From: LuKreme on
On 30-Dec-2009, at 12:20, Brian Mathis wrote:
> I've not used mailmain or ezmlm for this purpose, but so called
> "mailing list software" that's available as open source is often meant
> to be used for having discussions with numerous people through email.
> Using systems like that as a bulk mailer is generally a really bad
> idea and requires a lot of intricate configuration to ensure no one
> can reply to the whole list, etc…

No, that's simply not true. Mailman works perfectly well for sending announcement only mailings, and it is trivial to setup a list so that subscribers cannot post.

Nothing tricksy or intricate about it.


--
The person on the other side was a young woman. Very obviously a
young woman. There was no possible way that she could have been
mistaken for a young man in any language, especially Braille.

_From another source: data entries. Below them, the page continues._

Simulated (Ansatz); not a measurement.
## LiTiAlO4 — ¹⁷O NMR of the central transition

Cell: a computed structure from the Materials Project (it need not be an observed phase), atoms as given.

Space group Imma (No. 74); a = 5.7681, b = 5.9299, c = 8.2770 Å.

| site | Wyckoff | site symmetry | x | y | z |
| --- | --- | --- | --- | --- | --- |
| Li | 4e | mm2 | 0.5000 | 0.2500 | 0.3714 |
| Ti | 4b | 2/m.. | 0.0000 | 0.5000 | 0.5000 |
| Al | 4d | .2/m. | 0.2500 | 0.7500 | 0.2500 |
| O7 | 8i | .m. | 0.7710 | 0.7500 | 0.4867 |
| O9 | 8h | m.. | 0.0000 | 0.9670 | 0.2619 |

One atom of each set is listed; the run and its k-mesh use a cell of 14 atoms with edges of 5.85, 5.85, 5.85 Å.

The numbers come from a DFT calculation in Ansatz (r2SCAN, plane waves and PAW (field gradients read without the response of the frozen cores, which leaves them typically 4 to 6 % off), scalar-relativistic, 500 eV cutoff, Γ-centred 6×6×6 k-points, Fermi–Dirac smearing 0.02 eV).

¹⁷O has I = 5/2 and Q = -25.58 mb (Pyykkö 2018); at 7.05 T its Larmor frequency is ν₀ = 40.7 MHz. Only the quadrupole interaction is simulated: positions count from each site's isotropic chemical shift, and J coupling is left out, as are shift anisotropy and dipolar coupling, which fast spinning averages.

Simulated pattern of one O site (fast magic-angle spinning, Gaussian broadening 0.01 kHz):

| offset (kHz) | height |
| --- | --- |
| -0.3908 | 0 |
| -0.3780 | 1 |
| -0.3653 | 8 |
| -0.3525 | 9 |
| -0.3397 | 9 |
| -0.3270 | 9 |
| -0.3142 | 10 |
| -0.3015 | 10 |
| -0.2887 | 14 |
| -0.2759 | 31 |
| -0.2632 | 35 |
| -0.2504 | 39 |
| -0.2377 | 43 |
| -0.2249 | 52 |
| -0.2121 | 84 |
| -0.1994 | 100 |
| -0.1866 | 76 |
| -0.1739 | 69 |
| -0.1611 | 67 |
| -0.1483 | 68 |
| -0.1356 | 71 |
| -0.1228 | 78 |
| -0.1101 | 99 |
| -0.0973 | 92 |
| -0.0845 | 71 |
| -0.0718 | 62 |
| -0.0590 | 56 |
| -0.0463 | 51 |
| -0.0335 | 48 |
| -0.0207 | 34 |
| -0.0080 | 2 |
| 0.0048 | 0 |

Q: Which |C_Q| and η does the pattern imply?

From: Jacqui Caren-home on
LuKreme wrote:
> On 30-Dec-2009, at 11:43, Port Able wrote:
>> Do the online ESP's develop their own email servers?
> Bwahahahahah! Um. No.

Excuse me!

A year or so ago we worked on a postfix mod to enable delivery rate
limiting and active MSP profile management. It did not work as well
as we hoped and we have since developed our own delivery systems.
Postfix is a great (probably the best IMHO) general purpose MTA but
for a highly specific (distributed) low overhead delivery system
designed to work within the (constantly changing) limitations specified
by MSPs the changes postfix required would have ended up as a re-write
to work with any decent performance.

I *know* other commercial MSP's (our competitors) also use custom
delivery subsystems although I think we are currently the only ones with
a distributed delivery system that uses active MSP delivery profiles
and MSP "delivery load balance" :-)

Jacqui

From: Stan Hoeppner on
Jacqui Caren-home put forth on 12/31/2009 5:28 PM:

> I *know* other commercial MSP's (our competitors) also use custom
> delivery subsystems although I think we are currently the only ones with
> a distributed delivery system that uses active MSP delivery profiles
> and MSP "delivery load balance" :-)

So you wrote your own custom MTA and sending cluster load balancing daemon from
scratch? Did you write them in C or Perl? How many hosts in this load balanced
sending cluster?

--
Stan

From: Port Able on
--- On Thu, 12/31/09, Jacqui Caren-home <jacqui.caren(a)ntlworld.com> wrote:
for a highly specific (distributed) low overhead delivery system
designed to work within the (constantly changing) limitations specified
by MSPs the changes postfix required would have ended up as a re-write
to work with any decent performance.


If MSP's force you to throttle your delivery speed, how does a distributed delivery system help?  Since it is presumably intended to increase throughput/speed, it seems counter-intuitive as you will reach their limits faster.


I *know* other commercial MSP's (our competitors) also use custom
delivery subsystems although I think we are currently the only ones with
a distributed delivery system that uses active MSP delivery profiles
and MSP "delivery load balance" :-)



This is very interesting.  Can you share any info or background on MSP profiles and their load balancing requirements?